Whether it’s former John Carroll wide receiver Josh McDaniels leading the Denver Broncos to a 6-0 start, Mount Union’s Pierre Garcon scoring the winning touchdown on Monday Night Football for the Indianapolis Colts or Coe’s Fred Jackson rushing for 163 yards for the Buffalo Bills in Week 2, it’s been something of a banner season for Division III alums at football’s highest level.
It’s proof positive that the dream doesn’t have to die the minute a player takes on the Division III label.
ATN talked with Jerheme Urban of Trinity (Texas) and Jason Trusnik of Ohio Northern about how they made it from Division III to the NFL, how they were treated when they arrived and what helped them believe they belonged.
Urban recalls meeting veterans, including stars Matt Hasselbeck and John Randle, when he joined the Seattle Seahawks as an undrafted free agent in 2003. Randle had come from a Division II school then known as Texas A&I and shared a connection with Urban because of it, but for other veterans, coming from Division III to the NFL seemed to require some explaining.
“When they first introduced themselves, and asked where I played, I told them Trinity, a small school in San Antonio,” Urban, now a wide receiver for the Arizona Cardinals, said in a phone interview. “For whatever reason I felt like I had to tell them why they had never heard of it. And they said ‘Well you’re here for a reason, you must be able to play.’ Early on, I kind of made more of a big deal of it than anybody else.”
“Once you get your opportunity, it puts that all aside,” said Trusnik, who was undrafted in 2006 when Division-III-defensive-end-turned-Jets-coach Eric Mangini took an interest in him. “Once you get [to the NFL], you’re all on the same level.”
But high school players rarely choose the Division III level if they’ve given hints of an NFL future. Cleveland.com wrote that Trusnik, a Browns linebacker listed at 6-4, 250, wrestled 112 pounds in high school. Urban chose Trinity over two Ivy League schools, and joined the Tigers intending to play quarterback.
What’s a little harder to project is an NFL-level work ethic and willingness to do whatever is necessary to succeed.
Trusnik says that when coach Dean Paul’s staff at Ohio Northern identified the pro potential in him, they never let him rely solely on his talent, instead pushing him to improve and never allowing him to take a play off. Stacey Hairston, an ONU grad and coach who had spent two seasons as a defensive back for the Browns, “knew what it took” and let Trusnik know he was good enough.
Urban had a similar experience with Mike Burton, a Trinity quarterback who’d had a shot with the San Diego Chargers before returning to his alma mater to coach. “He was always in my ear, ‘you’ve got the talent to do it,’ Urban said. “Always calling scouts that he had known in the CFL, trying to get them to take a look at me.”
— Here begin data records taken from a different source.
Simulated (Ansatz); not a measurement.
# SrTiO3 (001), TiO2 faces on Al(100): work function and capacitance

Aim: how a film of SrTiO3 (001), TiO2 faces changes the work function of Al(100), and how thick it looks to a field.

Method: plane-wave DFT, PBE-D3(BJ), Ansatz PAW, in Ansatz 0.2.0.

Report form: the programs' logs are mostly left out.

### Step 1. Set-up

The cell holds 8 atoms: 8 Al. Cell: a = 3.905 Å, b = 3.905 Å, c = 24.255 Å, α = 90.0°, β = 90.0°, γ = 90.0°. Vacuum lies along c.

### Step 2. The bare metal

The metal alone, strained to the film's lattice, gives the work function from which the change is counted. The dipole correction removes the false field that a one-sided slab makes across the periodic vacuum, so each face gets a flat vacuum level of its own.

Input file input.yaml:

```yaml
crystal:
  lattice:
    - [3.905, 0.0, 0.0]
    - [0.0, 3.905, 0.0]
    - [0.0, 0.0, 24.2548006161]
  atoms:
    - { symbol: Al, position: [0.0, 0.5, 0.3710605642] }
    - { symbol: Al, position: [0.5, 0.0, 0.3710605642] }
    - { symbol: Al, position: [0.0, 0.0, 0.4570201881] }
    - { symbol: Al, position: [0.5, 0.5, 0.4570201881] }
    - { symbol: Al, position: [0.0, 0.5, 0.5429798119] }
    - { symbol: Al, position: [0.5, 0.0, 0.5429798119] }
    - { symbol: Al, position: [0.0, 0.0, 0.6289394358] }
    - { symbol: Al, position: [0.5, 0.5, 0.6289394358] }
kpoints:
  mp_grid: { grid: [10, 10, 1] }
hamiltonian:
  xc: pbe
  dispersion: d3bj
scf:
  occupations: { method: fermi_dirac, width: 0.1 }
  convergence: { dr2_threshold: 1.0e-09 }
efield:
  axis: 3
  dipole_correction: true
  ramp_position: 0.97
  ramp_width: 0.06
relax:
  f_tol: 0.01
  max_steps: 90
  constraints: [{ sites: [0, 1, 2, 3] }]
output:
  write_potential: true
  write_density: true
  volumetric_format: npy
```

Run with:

Most importantly, both players responded to the coaching by working as hard as possible in preparation for their opportunity. When it came, each seized it.
Photo by Chris Blackford
Urban, at 6-3, 207 pounds, had an NFL build, but Seattle
didn’t really have a need at wide receiver. He worked his way
on to the team, and says the label of undrafted Division III player
actually bought him some time to develop and learn how getting open
in the NFL was different than being three or four steps ahead of a
defender in college.
Trusnik received a phone call from Mangini after the NFL draft.
“He gave me a real great opportunity coming out of Ohio Northern, out of D-III … I had to work my way up through the practice squad. I don’t think he treated me in any special way because I was a D-III guy. He likes hard workers, high-tempo, high-motor type guys.”
Fired by the Jets last season, Mangini’s new team engineered a midseason trade that sent a star to New York and brought Trusnik back home to Ohio.
After a foot injury brought him to the end of a three-season run in Seattle, Urban had a chance to return to his home state as well. His missed the Seahawks’ training camp in 2006, but the Cowboys called to give him a look.
At a one-man workout, with owner Jerry Jones and then-coach Bill Parcells watching from the sidelines on folding chairs, Urban impressed. He hadn’t been through camp with the Cowboys, but Todd Haley, then the receivers coach in Dallas, saw something in Urban.
“He said ‘one thing I really appreciate is you being in shape and ready to go.’ ” Urban recalls. “In Dallas, one thing he would constantly tell me was that he was happy with the way I worked at practice. In his words, I can run all day.”
Urban, who ran track at Trinity to stay competitive in the offseason, says he now has text-messaging buddies on the roster of the Kansas City Chiefs, where Haley is the head coach, who were referred to him by the coach because they had trouble staying in shape.
Urban didn’t last with his boyhood team, who cut him after a 2006 spent on the practice squad. When Haley became the offensive coordinator in Arizona, he wanted Urban to play for him.
“The following year when [Dallas] released me, Todd was the first person to call me from Arizona,” Urban recalls. “He said ‘hey, I’m going to go upstairs and go to bat for you’ for them to put a claim in for me.”
Now he’s a Cardinals regular in the final season of a three-year contract.
“For me my faith is the most important thing to me,” Urban says. “Looking back at how things work out, it’s kind of evident to me where I’ve been put for certain reasons.”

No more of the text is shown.